# Image Quilting

Andrew Vo

UC Berkeley COMPSCI 194-26, Fall 2020

## Introduction

The goal of this project is to implement an image quilting algorithm for texture synthesis and transfer. Texture synthesis is the process of expanding a small input texture sample into a larger one. Texture transfer is giving a target image the texture properties of a source image while maintaining its shape. Many of the methods in this project are inspired by this SIGGRAPH 2001 paper by Alexei Efros and William Freeman.

## Randomly Sampled Texture

Let's start with texture synthesis. The simplest way to expand a texture sample is to randomly sample small patches from the texture and stitch them together to create a larger texture. Several examples are shown below.

## Overlapping Patches

As you can see, randomly sampling patches creates a result that has a grid-like structure to it with many edge artifacts in the image. We want to create a smoother texture image that looks like it has not been sampled at all. In this section, we will improve our quilting algorithm by choosing samples with a high degree of similarity in overlapping regions between them.

Let's define two patches $B_1$ and $B_2$ with overlapping regions $B_{o_{1}}$ and $B_{o_{2}}$ respectively. Since we want the difference between the overlapping regions to be small, I took the sum of squared differences ($SSD$) of the overlapping regions and added the patches to a set $S$, ordered by their SSD value. This cost formula can be expressed in the equation below.

$$SSD = \sum \left(B_{o_{1}} - B_{o_{2}}\right)^2$$

After creating $S$, I filtered out the patches that were not within a constant factor of the minimum differing patch and finally randomly sampled a patch from the set to be put in our final texture. The filtering process is shown below. $B_{SSD}$ is the $SSD$ value of patch $B$ and $t$ is a small tolerance constant.

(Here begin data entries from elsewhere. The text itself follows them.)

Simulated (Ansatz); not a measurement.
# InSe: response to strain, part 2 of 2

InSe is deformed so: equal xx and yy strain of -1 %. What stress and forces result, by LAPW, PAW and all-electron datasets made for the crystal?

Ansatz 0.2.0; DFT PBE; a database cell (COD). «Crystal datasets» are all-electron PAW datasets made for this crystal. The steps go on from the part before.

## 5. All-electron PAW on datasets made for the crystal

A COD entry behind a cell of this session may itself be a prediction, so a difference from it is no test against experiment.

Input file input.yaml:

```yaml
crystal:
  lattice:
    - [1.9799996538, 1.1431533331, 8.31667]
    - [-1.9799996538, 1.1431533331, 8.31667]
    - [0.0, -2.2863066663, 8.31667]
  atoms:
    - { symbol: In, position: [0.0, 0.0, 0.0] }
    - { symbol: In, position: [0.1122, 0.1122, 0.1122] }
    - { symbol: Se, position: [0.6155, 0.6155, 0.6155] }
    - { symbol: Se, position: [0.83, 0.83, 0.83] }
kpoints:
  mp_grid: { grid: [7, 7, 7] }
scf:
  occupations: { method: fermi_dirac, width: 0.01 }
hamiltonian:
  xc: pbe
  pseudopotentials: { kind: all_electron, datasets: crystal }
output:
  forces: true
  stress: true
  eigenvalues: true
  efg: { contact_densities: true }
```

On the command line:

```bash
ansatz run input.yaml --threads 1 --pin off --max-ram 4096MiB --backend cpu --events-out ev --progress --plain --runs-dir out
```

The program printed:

$$S = \{B\} \hspace{0.1in} s.t. \hspace{0.1in} B_{SSD} < B_{min_{SSD}} * (1 + t)$$

After implementing this algorithm, we can see that our results look significantly better than randomly choosing samples. Note that some of the images have black borders at the edges because the patches did not fit evenly in the resulting image shape.

## Seam Finding

Although our results from the previous section look excellent, we can still improve our textures by cutting the overlapping regions of patches along its minimum error boundary instead of cutting it in half. A diagram of this from the research paper is shown below.

To find the minimum error boundary, we will need to use dynamic programming to find the minimum cost contiguous path from the top to the bottom of the overlap. We can utilize the same $SSD$ metric used in the previous section to guide our dynamic programming algorithm modeled below. $E$ represents the minimum cumulative error up to some position $(i, j)$ in our overlap area and $e$ represents the $SSD$ cost at some position $(i, j)$.

$$E(i, j) = e_{i, j} + min\{E(i - 1, j - 1), E(i - 1, j), E(i - 1, j + 1)\}$$

This process is illustrated with some example pictures.

After applying seam finding to the images in the previous section and to several of my own images, these are the results:

## Comparing Methods

After going through the sections above, we can see how our results improved with each method.

## Texture Transfer

We can do more than just creating larger texture samples with our image quilting algorithm. Using our texture synthesis code, we can slightly modify it so that we can transfer textures from a source image to a target image. This modification involves adjusting our $SSD$ cost metric such that it takes in an additional term for a correspondence map $\overrightarrow{C}$ between the source and target images. This map allows us to pair patches between the images that have a similar corresponding quantity such as illuminance, orientation angles, etc. The redefined cost metric is shown below. $\alpha$ is a constant value between 0 and 1 that will determine the weight of our SSD terms.

$$SSD = \alpha * \sum \left(B_{o_{1}} - B_{o_{2}}\right)^2 + (1 - \alpha) * SSD_{\overrightarrow{C}}$$

The results of texture transfer on some example images are shown below. For the correspondence map, I used the blurred illuminance values between images to define the pair relationships.

## Bells & Whistles

For Bells & Whistles, I coded my own cut function in Python. In my implementation, my function takes in the overlapping cost image as input and performs the dynamic programming algorithm described in the seam section. In addition to keeping track of the lowest cost error through the overlap, I stored the coordinate positions so that I could reconstruct the min-cost path working backward. Although my function was designed for vertical overlaps, it also works for horizontal overlaps by rotating the horizontal overlap to the right by 90 degrees. The path returned by my implementation would then simply have their $x$ and $y$ values swapped so that the seam travels from the left to the right of the overlap.

## Final Thoughts

Overall, this project was very interesting to work on! I had an enjoyable time coding the texture synthesis algorithms and creating funny texture transfer images. I had a lot of difficulty with image alignment in the overlapping and seam finding sections of the project but I was able to overcome these challenges by breaking down the texture creation into smaller subproblems. I am excited to see how else texture synthesis can be applied to images in unique ways!